Throughout our conversation, Mamun, a soft-spoken 33-year-old Bangladeshi foreign worker, with his girlfriend by his side, is candid but laconic with his responses. 

Me: “So happy together or not?”

Mamun: “Happy.”

Me: “What do you do when you go out dating?”

Mamun: “Jalan.” 

Having worked in Singapore for 10 years, Mamun met his girlfriend, an Indonesian foreign domestic worker, through Facebook. They got together about 6 months ago. 

Like Hadi, Mamun is also keeping his girlfriend company while she meets her friends. Beyond the jalan jalan, and these meetups with her friends, they indulge in the occasional movie. 

Mamun admits that getting a girlfriend was a thought he already had when he first came to Singapore. Laughing, he shrugs it off when I ask if he found the process arduous, Glancing sideways at his girlfriend, he hesitates for just a moment before saying, “I want to say I don’t know.” 

Based on Susanti’s and Mamun’s accounts of their relationships, it seems that the typical relationships that foreign domestic workers can have are limited by their one off-day per month. Time and space are luxuries that are rationed between socialising with their friends and their significant others.

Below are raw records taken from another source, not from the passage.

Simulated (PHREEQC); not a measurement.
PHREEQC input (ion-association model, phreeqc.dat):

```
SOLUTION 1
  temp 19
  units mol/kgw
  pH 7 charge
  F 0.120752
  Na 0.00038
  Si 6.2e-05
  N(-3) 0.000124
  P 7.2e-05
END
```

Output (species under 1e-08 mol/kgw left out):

While these couples were lucky enough to have found a relationship in Singapore, what about those for whom love remains elusive?

From left: Eden, Bernadeth, and Christine—ladies on a day out.
The answer to that lies with 28-year-old Bernadeth who’s single, and enjoying Chickenjoy with her cousins, Eden and Christine, when I approach them for a chat. Given that Eden’s a 34-year-old single mother while Christine’s a 41-year-old married mother, Bernadeth’s the most available bachelorette of the three Filipino domestic workers.

But Bernadeth doesn’t think about finding a boyfriend in Singapore, “Because mostly the guys here are not interested.” 

“Yeah you can see, most of the guys here are naughty—I’m not saying that you are, but most, right?” she says as she glances around the area, eliciting laughter from the rest of us. 

Bernadeth isn’t hopeful of her chances with local Singaporean men either.

“I don’t know if they will like me!” she says, her self-deprecating tone drawing further guffaws.

“She’s trying but it’s difficult. Sometimes relationship is very difficult to find,” Eden chimes in. 

“I’m not picky but—I’m just securing myself, yeah like that,” Bernadeth explains. 

When it comes to love, these ladies value commitment and serious engagement. But the men they encounter often don’t have these in mind. Even if Bernadeth were to meet someone while out, she’d ignore him. 

“They want to say ‘can I get your number’, they talk like that, they don’t engage.”

After all, she’s been the target of unwanted inappropriate propositions.

Men have said to her, “I give you fifty, come with me, I give you fifty”. 

While she’s heard of other foreign workers meeting through Facebook, she’s doubtful of the sincerity of such relationships.

“True love haha, they say true love, but I don’t know,” Bernadeth muses. 

Romance, however, isn’t completely absent from her life. When I ask if she’s tried Tinder, she talks animatedly about her encounter with a German man she recently matched with. They had only met once, in the company of Eden and Christine. 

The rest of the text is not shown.